B. Holders of permits which use groundwater in connection with an animal feeding operation which houses swine and primarily uses a liquid waste management system where animals are primarily housed in a roof-covered structure shall be required to indicate such use in their annual water use report. Such holders shall also indicate whether or not the animal feeding operation is licensed pursuant to the Oklahoma Concentrated Animal Feeding Operations Act.
C. The Board shall notify the State Department of Agriculture of the names and addresses of all permit holders who report usage of groundwater in connection with an animal feeding operation which houses swine and which primarily uses a liquid waste management system where animals are primarily housed in a roof-covered structure and who are not licensed pursuant to the Oklahoma Concentrated Animal Feeding Operations Act.
Added by Laws 1972, c. 248, § 12, eff. July 1, 1973. Amended by Laws 1998, c. 404, § 20, eff. Aug. 1, 1998.
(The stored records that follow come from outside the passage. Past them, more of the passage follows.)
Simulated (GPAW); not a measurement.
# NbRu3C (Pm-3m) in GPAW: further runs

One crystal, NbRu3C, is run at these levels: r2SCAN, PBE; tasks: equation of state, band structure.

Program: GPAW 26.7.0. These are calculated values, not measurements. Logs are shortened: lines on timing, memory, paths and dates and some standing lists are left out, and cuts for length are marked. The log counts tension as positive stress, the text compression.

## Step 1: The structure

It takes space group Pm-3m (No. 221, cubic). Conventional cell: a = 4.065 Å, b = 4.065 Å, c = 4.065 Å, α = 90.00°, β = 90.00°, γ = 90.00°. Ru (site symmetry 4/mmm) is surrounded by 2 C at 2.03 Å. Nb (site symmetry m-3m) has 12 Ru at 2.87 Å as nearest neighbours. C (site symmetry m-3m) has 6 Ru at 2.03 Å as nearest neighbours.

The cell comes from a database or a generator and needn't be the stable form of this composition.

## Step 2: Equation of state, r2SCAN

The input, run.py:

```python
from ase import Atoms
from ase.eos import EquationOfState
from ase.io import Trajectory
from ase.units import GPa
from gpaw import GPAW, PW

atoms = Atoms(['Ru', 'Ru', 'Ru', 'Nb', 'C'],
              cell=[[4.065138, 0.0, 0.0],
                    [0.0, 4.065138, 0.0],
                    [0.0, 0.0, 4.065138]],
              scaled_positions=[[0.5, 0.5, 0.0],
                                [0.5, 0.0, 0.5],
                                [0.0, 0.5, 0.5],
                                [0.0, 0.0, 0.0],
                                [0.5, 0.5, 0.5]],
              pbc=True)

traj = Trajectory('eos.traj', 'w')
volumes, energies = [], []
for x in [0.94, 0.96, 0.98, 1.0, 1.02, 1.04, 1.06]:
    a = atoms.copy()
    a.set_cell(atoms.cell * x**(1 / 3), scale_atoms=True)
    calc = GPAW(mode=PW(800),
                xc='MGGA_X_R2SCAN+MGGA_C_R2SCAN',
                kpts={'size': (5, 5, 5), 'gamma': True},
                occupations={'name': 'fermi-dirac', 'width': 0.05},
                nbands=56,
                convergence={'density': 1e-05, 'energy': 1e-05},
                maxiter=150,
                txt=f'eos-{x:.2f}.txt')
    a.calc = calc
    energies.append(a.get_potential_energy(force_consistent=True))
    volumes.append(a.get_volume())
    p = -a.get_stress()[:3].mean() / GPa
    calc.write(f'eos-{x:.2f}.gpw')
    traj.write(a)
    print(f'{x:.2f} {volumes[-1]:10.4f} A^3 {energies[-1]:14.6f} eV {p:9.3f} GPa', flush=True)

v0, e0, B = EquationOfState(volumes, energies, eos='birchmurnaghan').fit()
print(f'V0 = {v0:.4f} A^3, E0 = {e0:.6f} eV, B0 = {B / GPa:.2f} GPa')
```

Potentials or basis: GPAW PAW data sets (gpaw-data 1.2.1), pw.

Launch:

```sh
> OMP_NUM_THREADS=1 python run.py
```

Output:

§821020.13. Surrender of permits.
The Board may accept the surrender of ground water permits by the holder thereof pursuant to rules and regulations adopted by the Board. Laws 1972, c. 248, Section 13. Eff. July 1, 1973.
Laws 1972, c. 248, § 13, eff. July 1, 1973.
§821020.14. Prior use of groundwater.
Nothing in this act shall be construed to deprive any person of any right to the use of ground water in such quantities and amounts as were used or were entitled to be used prior to the enactment hereof. Any person having the right to place ground water to beneficial use prior to the effective date of this act shall have the right to bring his use under the provisions of this act. Determinations of prior rights to the use of groundwater made by the Board pursuant to Board rules and regulations are hereby validated.
Laws 1972, c. 248, § 14, eff. July 1, 1973.
§82-1020.15. Waste - Prosecutions.
A. The Oklahoma Water Resources Board shall not permit any fresh groundwater user to commit waste by:
1. Drilling a well, taking, or using fresh groundwater without a permit, except for domestic use;
2. Taking more fresh groundwater than is authorized by the permit;
3. Taking or using fresh groundwater in any manner so that the water is lost for beneficial use;
4. Transporting fresh groundwater from a well to the place of use in such a manner that there is an excessive loss in transit;
5. Using fresh groundwater in such an inefficient manner that excessive losses occur;
6. Allowing any fresh groundwater to reach a pervious stratum and be lost into cavernous or otherwise pervious materials encountered in a well;
7. Permitting or causing the pollution of a fresh water strata or basin through any act which will permit fresh groundwater polluted by minerals or other waste to filter or otherwise intrude into such a basin or subbasin. The Board shall be precluded from determining whether waste by pollution will occur pursuant to the provisions of this paragraph if the activity for which the applicant or water user intends to or has used the water as specified under Section 1020.9 of this title is required to comply with rules and requirements of or is within the jurisdictional areas of environmental responsibility of the Department of Environmental Quality or the State Department of Agriculture;
8. Drilling wells and producing fresh groundwater therefrom except in accordance with the well spacing previously determined by the Board;
9. Using fresh groundwater for air conditioning or cooling purposes without providing facilities to aerate and reuse such water; or
10. Failure to properly plug abandoned fresh water wells in accordance with rules of the Board and file reports thereof.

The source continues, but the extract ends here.